Deadpool and Teddy

Deadpool 2 is the Saving Private Ryan of superhero movies. Not because it’s a genre classic (although it is) and not because it deconstructs superhero movies (although it does) but because there are more severed heads and limbs than at the beaches of Normandy.

The filmmakers couldn’t care less what offends people and assume that no one is too delicate to appreciate the trademarked Deadpool balance of hyper-violence and the gleefully profane.

One of the biggest improvements with this sequel to the surprise hit of 2016 is that the film feels less like a swing for the fences and instead like more of a natural progression for these characters in this specific corner of the Marvel Universe. Deadpool 2 is still constantly self-referential and meta, but the goofiness feels as if it fits the world as more than just an excuse to make fun of the endless influx of superhero movies.

Ryan Reynolds is charming as Wade Wilson, a smart-ass mercenary who’d rather do good for the world and hang out with his girlfriend than be the same angry a-hole he was last time. When a soldier from the future shows up trying to murder a teenage boy who will grow into a murderous despot, Deadpool has to decide whether to protect the life of a kid or save thousands of lives in a future he has no relationship with.
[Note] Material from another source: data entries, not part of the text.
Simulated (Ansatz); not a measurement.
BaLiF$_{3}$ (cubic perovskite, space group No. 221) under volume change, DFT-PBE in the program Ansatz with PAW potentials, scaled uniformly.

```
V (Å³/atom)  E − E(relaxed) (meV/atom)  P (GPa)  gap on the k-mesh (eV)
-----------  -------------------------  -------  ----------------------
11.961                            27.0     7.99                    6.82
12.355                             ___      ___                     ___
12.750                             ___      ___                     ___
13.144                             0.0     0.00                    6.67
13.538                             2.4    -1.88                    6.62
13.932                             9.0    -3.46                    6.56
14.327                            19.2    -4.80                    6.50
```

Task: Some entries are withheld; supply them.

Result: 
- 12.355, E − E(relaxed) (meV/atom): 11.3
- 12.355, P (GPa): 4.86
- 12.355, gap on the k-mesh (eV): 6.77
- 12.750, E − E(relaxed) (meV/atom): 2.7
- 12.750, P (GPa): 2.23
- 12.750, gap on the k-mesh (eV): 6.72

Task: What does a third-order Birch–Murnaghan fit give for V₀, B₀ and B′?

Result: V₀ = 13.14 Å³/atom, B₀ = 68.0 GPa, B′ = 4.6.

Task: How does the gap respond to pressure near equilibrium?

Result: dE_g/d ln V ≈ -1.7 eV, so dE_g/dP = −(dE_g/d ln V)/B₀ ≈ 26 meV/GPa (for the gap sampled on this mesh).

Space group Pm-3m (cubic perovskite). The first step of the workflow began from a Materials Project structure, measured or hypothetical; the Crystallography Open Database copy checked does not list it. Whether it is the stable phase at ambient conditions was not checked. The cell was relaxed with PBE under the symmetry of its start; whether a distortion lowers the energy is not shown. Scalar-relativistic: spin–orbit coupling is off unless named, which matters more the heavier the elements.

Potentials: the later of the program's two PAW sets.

The stakes are much higher (considering half of the first Deadpool took place on a freeway), but this is still nowhere near the cacophony of children’s tears that was Infinity War. With Josh Brolin perfectly reimagining his gruff demeanor to play Cable, a humorless warrior from the future, and Zazie Beetz stealing the show as the supernaturally lucky Domino, Deadpool 2 gives us people to care about instead of just characters to laugh at.

Director Tim Miller, who gave the first film the fast-paced and hilarious tone it needed, is replaced by David Leitch, one of the masterminds behind the modern classic John Wick. Leitch brings his impeccable action timing to the franchise, giving the movie a bone-splitting immediacy missing from the original. Obviously, the film exists primarily as a satire of superhero movies and all of the clichés inherent to the genre, but now it works equally well as an actual action movie. When it’s not funny, it’s exciting…which is a surprisingly complicated tone to balance.

It’s pretty incredible how much better Deadpool 2 is than the original. Those involved figured out everything that didn’t work about the film and smoothed it out to the point of invisibility. From the pacing to the plot all the way down to the tiny little Easter eggs hidden throughout the film, Deadpool 2 is an almost flawless example of an action/comedy. It even works for people that hate superhero movies since it meticulously ridicules everything that makes the worst ones feel like test-grouped clones quietly slinking off the assembly line.

Deadpool 2 is the hero we deserve. He likes chimichangas, a sexually adventurous life with his girlfriend, and killing people with swords. How could Superman ever hold a candle to that?